After the preliminary considerations in my study on the doctrine of salvation, we begin to take a look at the activity of man in salvation. This consists of three elements: repentance, faith, and conversion. First up, we’ll look at some principles associated with repentance.
Basic Meaning of the Word Repentance
There are a couple of different words in the Greek used to refer to the act of repentance. The core idea between them is this idea of changing your mind, and arriving at a different view of things. In addition, there are two ways to view the idea of repentance:
- Positive – When used in this sense, it refers to a turning TO God. Luke speaks of this form of repentance in Acts 26:20 when he recorded Paul defending himself in front of King Agrippa.
- Negative – This form of repentance has to do with changing our feelings about and turning AWAY from specific sins, whether in the form of idols, vain things, darkness, or giving in to the power of Satan.
Regardless of the type of repentance, it is clear that this is something that MAN does, not God…
- Luke 13:3 – “…but unless you repent…”
- Acts 2:38 – “Peter said to them, ‘Repent, and be baptized…'”
- Acts 3:19 – “Therefore repent and return…”
Three Elements of Repentance
Harold M. Freligh describes, “Repentance is like a triangle – it has three sides. And just as it takes all three sides to make a triangle, so all three aspects constitute repentance.”
- The Intellectual Aspects – Among other things, there must be an intellectual understanding about things like Christ’s death and resurrection, a recognition of our condition before God, and God’s willingness to forgive all who come to Him and ask forgiveness.

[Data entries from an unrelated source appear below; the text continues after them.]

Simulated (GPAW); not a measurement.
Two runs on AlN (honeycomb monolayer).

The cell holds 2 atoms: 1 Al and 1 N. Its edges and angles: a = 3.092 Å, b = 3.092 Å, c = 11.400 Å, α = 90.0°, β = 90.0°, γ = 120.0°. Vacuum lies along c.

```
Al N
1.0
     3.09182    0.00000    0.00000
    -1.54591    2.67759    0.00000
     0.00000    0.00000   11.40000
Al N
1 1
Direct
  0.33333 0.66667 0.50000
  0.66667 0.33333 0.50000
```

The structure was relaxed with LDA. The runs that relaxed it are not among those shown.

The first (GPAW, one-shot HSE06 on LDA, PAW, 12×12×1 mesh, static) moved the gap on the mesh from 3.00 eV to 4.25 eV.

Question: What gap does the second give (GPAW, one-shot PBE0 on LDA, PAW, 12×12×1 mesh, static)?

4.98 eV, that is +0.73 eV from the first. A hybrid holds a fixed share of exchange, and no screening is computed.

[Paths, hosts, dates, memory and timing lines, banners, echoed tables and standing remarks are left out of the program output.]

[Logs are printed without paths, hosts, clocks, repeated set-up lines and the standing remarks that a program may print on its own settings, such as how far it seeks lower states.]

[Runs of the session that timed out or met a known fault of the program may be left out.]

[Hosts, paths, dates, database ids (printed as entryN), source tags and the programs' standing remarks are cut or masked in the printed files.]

- The Emotional Aspects – Just as David poured out his heart in Psalm 51 in response to the realization of his sin, we too should have an emotional response, a sense of sadness, in regards to our sin (and it’s effects).
- The Volitional Aspects – In the story of the Prodigal Son we see the repentant son act on his free will. In Luke 15:18 we see him decide, “I will arise and go.” And then in v. 20, “he arose and went.”
Repentance in Bible Teaching
John the Baptist preached it. (Matthew 3:2)
Jesus commanded His disciples to preach it. (Luke 24:47)
Peter preached it at Pentecost. (Acts 2:38)
Understanding and Experiencing Repentance
Repentance is necessary for our sins of omission (failing to do what God commands) as well as our sins of commission (doing what God forbids). There are several tools that can bring people to repentance, including:
- Realization of God’s goodness (Romans 2:4)
- Preaching of the Word of God (Jonah 3)
- Preaching of the Cross and resurrection of Christ (Acts 2)
- Vision of God (Job 42)
Results of Repentance
Together with faith, repentance leads to forgiveness and pardon. Jesus also stated that there is rejoicing among the Heavenlies when a sinner repents (Luke 15:10). It’s clear that repentance plays a key role in the process of salvation.
Questions for Personal Reflection
- What means did God use in your life to bring you to repentance?
- How has the Word of God been instrumental in recognizing your need for repentance?
- What are your personal feelings about the repentance you’ve experienced?